SunBriteTV’s 4660HD is equipped to handle the Ten Plagues of Egypt—well, the first nine, anyway, since I can’t find anything in SunBriteTV’s warranty that covers firstborn children—thanks to a number of specific design features. The black outer chassis, for example, is made from high-impact, UV-tolerant, plastic resin. Internal fans keep the TV’s innards cool enough to operate in temperatures as high as 122 degrees (in the shade). Four fibrous air filters located on the back of the chassis keep dust, dirt, bugs, and other unwanted detritus from slipping inside. (SunBriteTV recommends cleaning these filters regularly if the TV is used in an area where dust or salt air is prevalent. Fortunately, the filters are relatively easy to remove and clean, or even replace, if necessary.) Also located on the back is a large hinged door (approximately 20 inches wide by 6 inches tall) that covers a recessed cavity containing all of the input and output jacks. Although you can’t camp in there, the space is large enough to accommodate four HDMI connections and still have room to tuck in a small surge suppressor. When closed, thick, pliable weatherstripping along the edges of the opening and the door compresses to form-fit around the cables connected to the TV, thereby sealing out moisture, dust, and bugs. The arrangement works well with up to about six cables, depending on how thick they are, but I can see where it would be hard to completely seal the compartment if you went crazy and ran cables to every single input—admittedly a pretty unlikely scenario. The 4660HD’s built-in 20-watt amplifier and down-firing speakers are beefier than those in the average flat-panel TV. Included with the TV are a very basic, weatherproof remote control, and Signature Series models offer RS-232 control as well. A protective dust cover is supplied to put over the TV when it isn’t going to be used for long periods of time.

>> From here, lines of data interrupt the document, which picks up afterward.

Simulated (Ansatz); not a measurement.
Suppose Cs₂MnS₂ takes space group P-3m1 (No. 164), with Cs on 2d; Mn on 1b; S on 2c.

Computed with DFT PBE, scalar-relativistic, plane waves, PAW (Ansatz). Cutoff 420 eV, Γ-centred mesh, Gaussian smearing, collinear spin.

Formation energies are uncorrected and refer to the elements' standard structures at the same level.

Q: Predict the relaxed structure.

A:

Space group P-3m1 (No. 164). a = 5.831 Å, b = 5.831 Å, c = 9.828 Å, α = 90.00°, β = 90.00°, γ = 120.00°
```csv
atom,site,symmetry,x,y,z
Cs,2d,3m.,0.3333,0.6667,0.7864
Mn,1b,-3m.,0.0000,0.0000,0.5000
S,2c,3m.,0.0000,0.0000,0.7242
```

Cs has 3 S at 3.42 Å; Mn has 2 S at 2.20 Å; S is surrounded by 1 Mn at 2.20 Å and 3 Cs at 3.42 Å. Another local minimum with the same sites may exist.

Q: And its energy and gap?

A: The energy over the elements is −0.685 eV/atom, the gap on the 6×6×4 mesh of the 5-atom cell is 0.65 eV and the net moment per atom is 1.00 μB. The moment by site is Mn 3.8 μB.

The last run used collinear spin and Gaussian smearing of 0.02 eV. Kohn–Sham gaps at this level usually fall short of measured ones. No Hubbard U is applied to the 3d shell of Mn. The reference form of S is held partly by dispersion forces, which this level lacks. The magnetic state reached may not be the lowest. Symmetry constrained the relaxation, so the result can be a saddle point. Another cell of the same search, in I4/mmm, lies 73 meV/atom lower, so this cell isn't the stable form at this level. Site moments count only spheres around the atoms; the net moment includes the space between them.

Of course, the 4660HD has plenty in common with indoor TVs, such as the aforementioned four HDMI inputs; one set each of component, S-video, and composite video inputs; a built-in ATSC/QAM tuner; multiple audio and video preset modes; as well as both analog and digital audio outputs. PiP is a no-show, however, and if you’re a fan of those newfangled Smart TVs with all their clever apps and multimedia streaming capabilities, you’ll be disappointed to learn that the 4660HD has neither an Ethernet port nor any wireless connectivity. (Sorry, dude. It looks like you’re going to have to use your smartphone to check out Kim Kardashian’s latest half-naked Instagram pictures.)
I knew what I’d want in an outdoor TV setup, but I’m a bit off the wall (which is why SunBriteTV sent a deck/planter pole in addition to an articulating wall mount with the 4660HD). So I spoke with several custom-install guys about their outdoor TV installation experiences. I expected the majority of the installs would involve a single source (satellite or cable) connected to the TV along with a dedicated amplifier and outdoor speakers every now and then. The reality is more varied. While there are plenty of straightforward solo-input setups, there are also a good number of full-bore installations in which the outdoor TV is viewed as just another one of the many screens in the whole-home system—and it’s not uncommon for the outdoor TV to have its own iPod dock or be able to monitor the home-security cameras. (That’s why they call it “custom.”) The SunBriteTV people mentioned that some of their TVs are installed in boats or other places near ocean water. They assured me, however, that although their TVs aren’t designed to take direct hits by waves over the bow, salty ocean air is not a problem.